The road that went by our place was not well kept up from our property on up the hill and further for some distance until it came to the Lucas ranch. There were no people living along that road. It was really only a wide trail. Alla Olds came that way whenever she called on us. It was adequate for a horse but not a team. Roads passing along ranches were kept up after a fashion, each man working out his poll tax. The road by Lucases and the Schmids and on down to the lake was open. Somewhere, not far from the Schmids’ place, lived a family named Thwing who spent summers on the Island. There was a cabin in the woods nearby in which there lived a man about whom there was much speculation. The story was that he was a Russian, a Nihilist or Anarchist, out of favor in the Czarist government. We did not know the straight of it, nor the outcome. One day he was there; then he was not, and that was all that was ever known.

Father ran his dairy at the leased Calkins’ Place until 1902 or 1903. He kept a hired man. I remember two hired men: William Devenney and William Bohringer. Mother and we girls lived in Seattle during the school year and hurried to the Island to be there when the Royal Annes were ripe. The summers were full of work for us; still there was time to play. We had our own small dock and our own rowboat. Father taught me how to handle it and also his sailboat. Once I rowed all the way by myself to Leschi Park and often Ollie and I rowed Mother to call on ladies in East Seattle. Father crossed the lake daily except Sunday with milk, cream, cottage cheese, which I made, vegetables and fruits in season. In 1902 he bought a lot on 19th near E. Jefferson, built a nice house, disposed of his dairy herd and left the Island, regretfully.

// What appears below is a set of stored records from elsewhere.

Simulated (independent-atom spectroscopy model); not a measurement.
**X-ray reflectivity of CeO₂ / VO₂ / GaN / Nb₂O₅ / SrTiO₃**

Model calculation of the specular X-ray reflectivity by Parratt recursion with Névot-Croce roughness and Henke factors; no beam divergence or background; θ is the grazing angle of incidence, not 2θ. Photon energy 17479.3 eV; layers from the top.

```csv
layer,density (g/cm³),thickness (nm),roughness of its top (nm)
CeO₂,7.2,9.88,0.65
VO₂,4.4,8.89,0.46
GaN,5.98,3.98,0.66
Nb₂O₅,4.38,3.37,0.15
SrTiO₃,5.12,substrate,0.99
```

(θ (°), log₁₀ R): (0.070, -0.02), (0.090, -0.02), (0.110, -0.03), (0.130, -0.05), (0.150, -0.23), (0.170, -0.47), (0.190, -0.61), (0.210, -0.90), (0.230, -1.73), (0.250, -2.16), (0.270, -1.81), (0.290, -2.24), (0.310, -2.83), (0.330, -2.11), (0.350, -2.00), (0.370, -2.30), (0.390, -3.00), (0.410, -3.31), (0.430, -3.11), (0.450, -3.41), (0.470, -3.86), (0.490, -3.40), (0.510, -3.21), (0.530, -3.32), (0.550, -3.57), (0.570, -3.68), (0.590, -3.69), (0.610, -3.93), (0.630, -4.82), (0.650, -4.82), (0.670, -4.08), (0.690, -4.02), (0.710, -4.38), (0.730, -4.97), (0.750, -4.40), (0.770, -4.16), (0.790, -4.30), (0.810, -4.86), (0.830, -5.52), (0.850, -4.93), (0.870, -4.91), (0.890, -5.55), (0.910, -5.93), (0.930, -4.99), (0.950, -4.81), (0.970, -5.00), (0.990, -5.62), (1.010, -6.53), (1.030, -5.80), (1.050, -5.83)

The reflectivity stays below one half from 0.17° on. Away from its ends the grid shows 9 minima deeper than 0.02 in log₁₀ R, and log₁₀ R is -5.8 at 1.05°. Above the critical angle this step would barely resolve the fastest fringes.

This house, probably Mercer Island’s oldest dwelling, was built on five
acres of land sold by C.C. Calkins to William Putnam Guitteau, Florence’s
father, in 1889.
(courtesy of Jane Meyer Brahm)

The house Father built on his 5-acre tract was a story and a half; with two rooms upstairs, three down, a front porch and a back stoop. It was never finished, even during our second residence there. The openings for the windows upstairs were raw. I don’t remember any glass. Downstairs there were real windows. The stairway was from the long kitchen. There were 17 steps. The kitchen was a good room, light, airy and homey. There was a long, homemade table, a square iron cook stove, an alcove for dish cupboards and a table below where dishes were washed. We threw the dishwater outdoors. The ceilings were high. We did not have a screen door. The Sandells in East Seattle did. I enjoyed hearing it squeak. To me, it was a token of elegance, as much as the piano they had in their front room. I have in my Renton home two pieces of furniture brought from Ohio to Wisconsin, later to Washington, that were in our Mercer Island home: a table and a hand-made high chair, both over 100 years old.

Not far, just across the yard, was a large woodshed. Back of it, the barn, and to the side, a chicken house. Beyond was a field for pasture and this side, close to the house and stretching several hundred feet straight ahead to the road, were a garden and more pasture. A well, with unprotected rim, had been dug beyond the garden. Over the rim Ollie slipped one day. I threw myself on my stomach, thrust my arms out and caught her hands. Then I yelled with all my might. Just as my fingers were giving way, Mother came running. She fell face down, caught Ollie’s wrists and drew her up. We had to rest before we could stand up. There was no way, without installing a pump, which was an expense that was out of the question, that could be done to prevent a reoccurrence, so unnecessarily we were warned to stay away from the well opening. Our living there was almost at its end anyway, for the caretakers of the Calkins’ Place, three-fourth of a mile away along the lakeshore, were moving away, and Father was leasing the place.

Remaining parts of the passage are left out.